Configuration Loading (modules/config.py)

Function: load_config(config_path: Path) -> Dict[str, Any]

Process:

1. Load DEFAULT_CONFIG
2. Read config.yaml (if exists)
3. Deep merge using deep_update()
4. If file doesn't exist, create it with defaults
5. Return merged config dict

Deep Merge Logic:

def deep_update(d, u):
    for k, v in u.items():
        if isinstance(v, dict) and k in d and isinstance(d[k], dict):
            deep_update(d[k], v)  # Recursive merge
        else:
            d[k] = v              # Overwrite

Logging:

logging.basicConfig(
    level=getattr(logging, os.environ.get('LOG_LEVEL', 'INFO').upper()),
    format="[%(asctime)s] %(levelname)s: %(message)s"
)

Storage Layer

1. MongoDB Storage (data_storage.py::MongoDBStorage)

Connection:

pymongo.MongoClient(
    uri,
    tlsAllowInvalidCertificates=True,  # macOS SSL compatibility
    connectTimeoutMS=30000,
    socketTimeoutMS=None,
    connect=True,
    maxPoolSize=50
)

Operations:

Fetch Existing Reviews

def fetch_existing_reviews() -> Dict[str, Dict[str, Any]]:
    reviews = {}
    for doc in self.collection.find({}, {"_id": 0}):
        review_id = doc.get("review_id")
        if review_id:
            reviews[review_id] = doc
    return reviews

Save Reviews (Bulk Upsert)

def save_reviews(reviews: Dict[str, Dict[str, Any]]):
    operations = [
        pymongo.UpdateOne(
            {"review_id": review["review_id"]},
            {"$set": review},
            upsert=True
        )
        for review in processed_reviews.values()
    ]
    result = self.collection.bulk_write(operations)
    log.info(f"Upserted {result.upserted_count}, modified {result.modified_count}")

Schema:

{
  "_id": ObjectId("..."),           // Auto-generated by MongoDB
  "review_id": "ChdDSUhN...",       // Unique Google review ID
  "author": "John Smith",
  "rating": 4.0,
  "description": {                  // Multi-language support
    "en": "Great place!",
    "es": "¡Lugar genial!",
    "he": "מקום נהדר!"
  },
  "likes": 3,
  "user_images": [                  // Array of image URLs (custom or S3)
    "https://cdn.example.com/reviews/xyz.jpg"
  ],
  "author_profile_url": "https://www.google.com/maps/contrib/...",
  "profile_picture": "https://cdn.example.com/profiles/abc.jpg",
  "owner_responses": {              // Business owner replies
    "en": {
      "text": "Thank you for your feedback!"
    }
  },
  "created_date": ISODate("2025-04-22T14:30:45.123Z"),
  "last_modified_date": ISODate("2025-04-22T14:30:45.123Z"),
  "review_date": ISODate("2025-04-15T08:15:22Z"),
  "company": "Thaitours",           // Custom metadata
  "source": "Google Maps",
  "local_images": [                 // Local file paths (optional)
    "review_images/reviews/xyz.jpg"
  ],
  "local_profile_picture": "review_images/profiles/abc.jpg",
  "original_image_urls": [          // Original Google URLs (optional)
    "https://lh3.googleusercontent.com/..."
  ],
  "original_profile_picture": "https://lh3.googleusercontent.com/..."
}

Indexes:

# Recommended indexes
db.google_reviews.createIndex({"review_id": 1}, {"unique": true})
db.google_reviews.createIndex({"created_date": -1})
db.google_reviews.createIndex({"rating": 1})
db.google_reviews.createIndex({"company": 1})

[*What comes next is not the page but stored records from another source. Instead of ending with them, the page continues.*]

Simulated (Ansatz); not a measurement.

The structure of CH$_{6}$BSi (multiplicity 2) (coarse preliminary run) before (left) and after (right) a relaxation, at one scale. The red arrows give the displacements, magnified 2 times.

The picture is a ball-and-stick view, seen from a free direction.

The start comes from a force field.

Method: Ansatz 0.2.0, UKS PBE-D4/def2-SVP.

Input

2. JSON Storage (data_storage.py::JSONStorage)

Purpose: Backup and standalone operation without MongoDB.

Files:

  • google_reviews.json - Array of review documents
  • google_reviews.ids - Newline-separated list of seen review IDs

Load:

def load_json_docs() -> Dict[str, Dict[str, Any]]:
    data = json.loads(self.json_path.read_text(encoding="utf-8"))
    return {d.get("review_id", ""): d for d in data if d.get("review_id")}

Save:

def save_json_docs(docs: Dict[str, Dict[str, Any]]):
    # Convert datetime objects to ISO strings
    for doc in processed_docs.values():
        for key, value in doc.items():
            if isinstance(value, datetime):
                doc[key] = value.isoformat()

    self.json_path.write_text(
        json.dumps(list(processed_docs.values()), ensure_ascii=False, indent=2),
        encoding="utf-8"
    )

Seen IDs:

def load_seen() -> Set[str]:
    return set(self.seen_ids_path.read_text().splitlines())

def save_seen(ids: Set[str]):
    self.seen_ids_path.write_text("\n".join(ids))

3. Merge Logic (merge_review())

Purpose: Combine new scrape data with existing review records.

Strategy:

def merge_review(existing: Dict | None, raw: RawReview) -> Dict:
    if not existing:
        # Create new document with all fields
        existing = {
            "review_id": raw.id,
            "author": raw.author,
            "rating": raw.rating,
            "description": {},
            "likes": raw.likes,
            "user_images": list(raw.photos),
            "author_profile_url": raw.profile,
            "profile_picture": raw.avatar,
            "owner_responses": {},
            "created_date": get_current_iso_date(),
            "review_date": parse_relative_date(raw.date, "en")
        }

    # Update text (multi-language support)
    if raw.text:
        existing["description"][raw.lang] = raw.text

    # Update rating if missing
    if not existing.get("rating"):
        existing["rating"] = raw.rating

    # Take max likes
    if raw.likes > existing.get("likes", 0):
        existing["likes"] = raw.likes

    # Union image lists
    existing["user_images"] = list({*existing.get("user_images", []), *raw.photos})

    # Update avatar if new one is larger (better quality)
    if raw.avatar and len(raw.avatar) > len(existing.get("profile_picture", "")):
        existing["profile_picture"] = raw.avatar

    # Add owner response
    if raw.owner_text:
        lang = detect_lang(raw.owner_text)
        existing.setdefault("owner_responses", {})[lang] = {
            "text": raw.owner_text
        }

    # Update timestamp
    existing["last_modified_date"] = get_current_iso_date()

    return existing

Key Features:

  • Additive: Never removes data, only adds or updates
  • Multi-language: Supports translations by storing description/owner_responses as dicts keyed by language code
  • Quality Preservation: Takes maximum likes, largest avatar URL
  • Deduplication: Uses set operations for image URL lists

Image Processing Pipeline

1. Image Handler (modules/image_handler.py)

Class: ImageHandler

Initialization:

def __init__(self, config: Dict[str, Any]):
    self.image_dir = Path(config.get("image_dir", "review_images"))
    self.max_workers = config.get("download_threads", 4)
    self.max_width = config.get("max_width", 1200)
    self.max_height = config.get("max_height", 1200)
    self.replace_urls = config.get("replace_urls", False)
    self.custom_url_base = config.get("custom_url_base", "https://mycustomurl.com")
    self.s3_handler = S3Handler(config)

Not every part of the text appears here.